Bisset v. R. - TCC: Appellant not engaged in insurable employment with her husband’s construction business

Bisset v. R. - TCC:  Appellant not engaged in insurable employment with her husband’s construction business

http://decision.tcc-cci.gc.ca/tcc-cci/decisions/en/item/144800/index.do

Bisset v. M.N.R.  (June 8, 2016 – 2016 TCC 145, V. Miller J.).

Précis:  The appellant worked as a bookkeeper for her spouse who ran a small construction business.  She had no training as a bookkeeper and relied upon advice from her brother, who was an accountant.  She testified that she worked 20 hours per week but had no fixed schedule;  she worked from her home.  After completing 600 hours (the minimum necessary to entitle her to benefits) she took maternity leave.  CRA denied her claim on the basis that she was not engaged in employment similar to arm’s length employment.  The Tax Court accepted that CRA’s interpretation of the facts was reasonable and dismissed the appeal.

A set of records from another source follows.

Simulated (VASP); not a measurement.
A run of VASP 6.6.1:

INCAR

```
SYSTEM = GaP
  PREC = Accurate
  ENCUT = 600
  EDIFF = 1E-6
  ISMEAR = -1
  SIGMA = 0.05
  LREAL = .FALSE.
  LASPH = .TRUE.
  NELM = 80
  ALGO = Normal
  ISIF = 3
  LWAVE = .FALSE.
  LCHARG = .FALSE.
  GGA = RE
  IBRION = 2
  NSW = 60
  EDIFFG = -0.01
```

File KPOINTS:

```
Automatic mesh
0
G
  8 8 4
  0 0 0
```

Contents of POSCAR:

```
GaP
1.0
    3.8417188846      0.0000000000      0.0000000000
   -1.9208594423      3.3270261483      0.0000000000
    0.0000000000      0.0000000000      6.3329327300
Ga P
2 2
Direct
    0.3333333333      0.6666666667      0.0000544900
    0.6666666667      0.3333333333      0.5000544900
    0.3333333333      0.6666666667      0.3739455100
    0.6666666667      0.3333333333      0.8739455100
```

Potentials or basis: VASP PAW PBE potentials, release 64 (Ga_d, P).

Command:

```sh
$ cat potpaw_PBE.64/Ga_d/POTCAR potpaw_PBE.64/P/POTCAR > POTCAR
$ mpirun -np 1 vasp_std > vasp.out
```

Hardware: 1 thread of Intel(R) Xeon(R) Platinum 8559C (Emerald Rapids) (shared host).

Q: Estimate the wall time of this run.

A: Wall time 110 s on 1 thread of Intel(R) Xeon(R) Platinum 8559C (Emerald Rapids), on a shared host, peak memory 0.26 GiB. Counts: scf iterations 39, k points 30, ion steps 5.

Decision:   The facts of this case were not complex:

[4]             The Payer operated a small carpentry and construction business as a sole-proprietorship under the name Birch Point Contracting (the “Business”). He started this Business in May 2014 and it operated year-round. The Business specialized in renovating kitchens and bathrooms and constructing patios and decks.

[5]             The Payer hired two workers to assist him with the construction Business – his father-in-law and an unrelated worker. He engaged the Appellant, his spouse, to perform office administration duties for the Business. Those duties included (i) running errands; (ii) maintaining the books and records; (iii) tracking income and paying expenses; (iv) processing the payroll; and (v) making the bank deposits for the Business. The Appellant had no prior experience as a bookkeeper but her brother is an accountant and she was able to consult him concerning her duties.

[6]             The Appellant performed her duties from her home. She had no set schedule and she worked around her children’s schedules and her other responsibilities. The Appellant agreed that she usually completed most of her duties on Tuesdays when her 2 year old child was at day-care.

[7]             The Appellant worked for the Payer from May 2014 to July 2014 without pay. She performed these same duties for the Payer from August18, 2014 to April 3, 2015 and she was paid $12/per hour for a 20 hour work week.

[8]             The Appellant stated that she did not always work 20 hours each week but she did work 40 hours every two weeks.

[9]             The Minister assumed that neither the Appellant nor the Payer kept track of the hours that the Appellant worked. However, the Appellant testified that she kept track of her hours on a calendar and she transferred the number of hours to a timesheet each month. To corroborate her testimony, she tendered two timesheets for the month of January. She stated that she had destroyed the calendar.

[10]        All of the workers were paid on a bi-weekly basis by direct deposit. The construction workers had their pay deposited into their personal bank accounts. Whereas, the Appellant’s pay was included with the Payer’s earnings and deposited into the Payer’s personal bank account.

[11]        The Appellant ceased working for the Payer on April 3, 2015 to go on maternity leave. Her baby was born on April 7, 2015.

The Tax Court concluded that the Minister’s position was reasonable on the facts:

[17]        The question is whether, having regard to all the circumstances of the employment, they would have entered into a substantially similar contract of employment if they were not related to each other. It is my opinion that the answer to this question is no. My opinion is based on the following.

[18]        Prior to the period in question, the Appellant worked for the Payer for at least three months without being paid. She said that she performed the same duties in May to July 2014 as she performed from August 2014 to April 2015. She again worked for the Payer from May 2015 to April 2016 without receiving any pay.

[19]        The Payer employed two construction workers who were paid for all the hours they worked. Their pay was deposited directly into each of their accounts.

[20]        The Appellant had her own personal bank account but her pay was not deposited into her account. It was included with the Payer’s earnings and deposited into the Payer’s bank account. The Appellant stated that this procedure was followed for convenience as all family bills were paid from the Payer’s bank account. However, there was no evidence concerning the amount of the Payer’s earnings or the amount deposited into his account every two weeks and I am left to wonder whether the Appellant was actually paid.

[21]        The Appellant was paid for working for the Payer for 600 hours. This is the exact number of hours she required to qualify for employment insurance benefits.

[22]        The Payer did not take steps to hire another bookkeeper to perform the Appellant’s duties after she went on maternity leave.

[23]        When I consider the facts presented at the hearing, the testimony and the exhibit presented at the hearing with respect to the remuneration paid, the terms and conditions, the duration and the nature of the work performed, I conclude that the Minister’s decision was reasonable. The appeal is dismissed.